Asia's dangerous flash points

As disputes among Pacific neighbors threaten to spread, US's Albright and Cohen visit to help cool off the region.

Security tensions are rising in East Asia - the same neighborhood that brought you Vietnam, Korea, and the Pacific theater of World War II.

North Korea is apparently preparing to test another missile, China and Taiwan are squabbling anew, and push is coming to shove over a disputed group of islands in the South China Sea - three hot spots that could easily draw in the US and other countries.

Secretary of State Madeleine Albright and Defense Secretary William Cohen are visiting Asia this week to address these matters. Recently President Clinton personally encouraged India and Pakistan, the two newest members of the nuclear-weapons club, to back away from a violent clash along their border.

"By any measure, tensions are up," says Richard Armitage, a former assistant secretary of defense and longtime Asia-watcher.

The divided Korean peninsula is in some ways a cold-war leftover, but today's disputes aren't part of any grand global conflict. These are fights over sovereignty - over who will rule what - that have stumped leaders and diplomats for decades.

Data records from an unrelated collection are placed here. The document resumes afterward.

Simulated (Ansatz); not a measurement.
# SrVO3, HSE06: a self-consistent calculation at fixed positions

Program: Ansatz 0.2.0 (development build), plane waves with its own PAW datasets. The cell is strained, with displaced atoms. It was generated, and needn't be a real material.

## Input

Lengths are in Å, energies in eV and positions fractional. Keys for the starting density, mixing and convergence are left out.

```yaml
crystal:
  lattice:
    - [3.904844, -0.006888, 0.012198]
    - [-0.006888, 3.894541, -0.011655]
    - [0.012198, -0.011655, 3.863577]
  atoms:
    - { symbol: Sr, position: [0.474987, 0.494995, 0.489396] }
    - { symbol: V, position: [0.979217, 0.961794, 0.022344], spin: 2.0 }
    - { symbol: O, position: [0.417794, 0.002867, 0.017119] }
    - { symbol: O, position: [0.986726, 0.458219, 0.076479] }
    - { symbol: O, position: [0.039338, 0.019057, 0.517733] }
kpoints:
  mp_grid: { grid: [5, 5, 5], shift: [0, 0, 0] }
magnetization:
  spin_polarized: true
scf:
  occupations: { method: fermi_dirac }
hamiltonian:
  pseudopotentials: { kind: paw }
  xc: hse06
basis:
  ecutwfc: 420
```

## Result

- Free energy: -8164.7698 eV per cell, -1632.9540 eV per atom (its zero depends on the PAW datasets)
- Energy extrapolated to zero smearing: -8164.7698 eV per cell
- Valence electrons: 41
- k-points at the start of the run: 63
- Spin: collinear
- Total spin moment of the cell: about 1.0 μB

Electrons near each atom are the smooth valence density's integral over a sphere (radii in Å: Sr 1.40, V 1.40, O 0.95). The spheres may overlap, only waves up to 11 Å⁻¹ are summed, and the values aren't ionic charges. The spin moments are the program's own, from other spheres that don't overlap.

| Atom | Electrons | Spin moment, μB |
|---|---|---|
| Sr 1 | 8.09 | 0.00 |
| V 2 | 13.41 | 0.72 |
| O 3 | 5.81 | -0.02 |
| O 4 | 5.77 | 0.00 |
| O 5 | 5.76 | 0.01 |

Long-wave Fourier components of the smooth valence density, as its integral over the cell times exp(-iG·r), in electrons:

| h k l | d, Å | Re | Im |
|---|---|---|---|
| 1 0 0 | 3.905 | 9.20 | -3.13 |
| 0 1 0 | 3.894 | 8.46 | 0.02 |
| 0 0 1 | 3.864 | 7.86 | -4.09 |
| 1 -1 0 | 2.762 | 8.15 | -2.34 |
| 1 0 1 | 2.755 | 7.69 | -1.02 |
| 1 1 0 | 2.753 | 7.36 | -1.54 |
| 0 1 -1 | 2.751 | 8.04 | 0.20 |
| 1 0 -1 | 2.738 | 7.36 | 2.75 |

The conflicts percolating in East Asia today, adds MIT political scientist Richard Samuels, "are among the most intractable problems in world affairs." If any of them get out of hand, the effects will be quickly felt outside the region. An act of Congress says the US will consider "any effort to determine the future of Taiwan by other than peaceful means" a matter of "grave concern."

In March 1996, the last time China acted belligerently toward the island it calls a renegade province, Mr. Clinton sent two aircraft carriers to patrol seas near Taiwan as a show of force.

The US, which stations some 37,000 troops in South Korea to help deter North Korea from an attack, has been leading efforts to discourage the reclusive communist state from developing nuclear weapons and ballistic missiles. And the US has long kept an eye on the disputed Spratly Islands, which lie atop what some experts say are lucrative oil and mineral deposits under the South China Sea. Brunei, China, Malaysia, Singapore, Taiwan, and Vietnam claim all or part of the islands.

In 1995 China began construction on a Spratly reef that is well inside the Philippines's 200-mile "exclusive economic zone" and more than 1,000 miles from the Chinese coast. China has ignored Philippine protests, and other countries have not rallied to the Philippine cause, despite the satellite dishes and antiaircraft guns on what China calls "fishermen's structures." On July 19 a Chinese fishing boat sank after an encounter with a Philippine naval vessel - a clash that China protested and that the Philippines called accidental. "No one's giving them any help on [the] reef; I think they wanted to make a statement," says Professor Samuels.

Apparently, the message was received. Yesterday, Ms. Albright said in Singapore that the US and other countries "cannot simply sit on the sidelines and watch." She encouraged a regional security forum in which she was participating to take up the issue even though China insists that it will discuss the Spratlys only on a one-on-one basis with other claimants. "The stakes are too high to permit a cycle to emerge in which each incident leads to another with potentially greater risks and graver consequences," Albright said.

Ever since July 9, when Taiwan President Lee Teng-hui indicated that relations between his government and China should be "state to state," people have wondered how strongly the authorities in Beijing would react. So far, the response has been limited to harsh criticism and diplomatic snubs. Mr. Lee's statement seems at odds with the idea of "one China," which Beijing insists that Taiwan respect. China maintains its right to use force to prevent a splintering of China - which is how Chinese officials see Taiwanese moves toward independence. In the past, China has used war games and missile launches to register displeasure.

The US also respects the "one China" policy - as its officials have explained to Taiwan and China recently - but the situation is delicate, in part because Taiwan has become increasingly democratic. "We claim to go to war to protect human rights and self-determination," observes Samuels, referring to the US-led NATO attack in defense of Kosovo. "Will we do that for Taiwan? It's a tough one."

North Korea, long known for unpredictable and diplomatically confusing actions, seems on the verge of another. Reports citing US intelligence sources say the country is preparing to test-launch a long-range missile in the coming weeks.

If the launch takes place, it would be a thumb in the eye of the US, South Korea, and other countries that have been trying to work with North Korea.

South Korean President Kim Dae Jung has pursued a politically costly "sunshine policy" toward North Korea - and a missile launch would hurt his efforts to maintain the relative openness he has achieved.

At the same time, Mr. Kim has taken steps to expand South Korea's own missile program, raising fears of an arms race that could further delay peaceful reunification on the peninsula.

Japan, already upset about a test launch last August, would be hard pressed to come up with a response that did not alienate hundreds of thousands of Koreans who live in Japan but maintain ties with North Korea.

And the Clinton administration would have a harder time dealing with its critics. "It's a tremendous irony that the most powerful nations of the world are busy trying to coddle the least reputable nation and prolonging the regime of that country," says Mr. Armitage, referring to North Korea.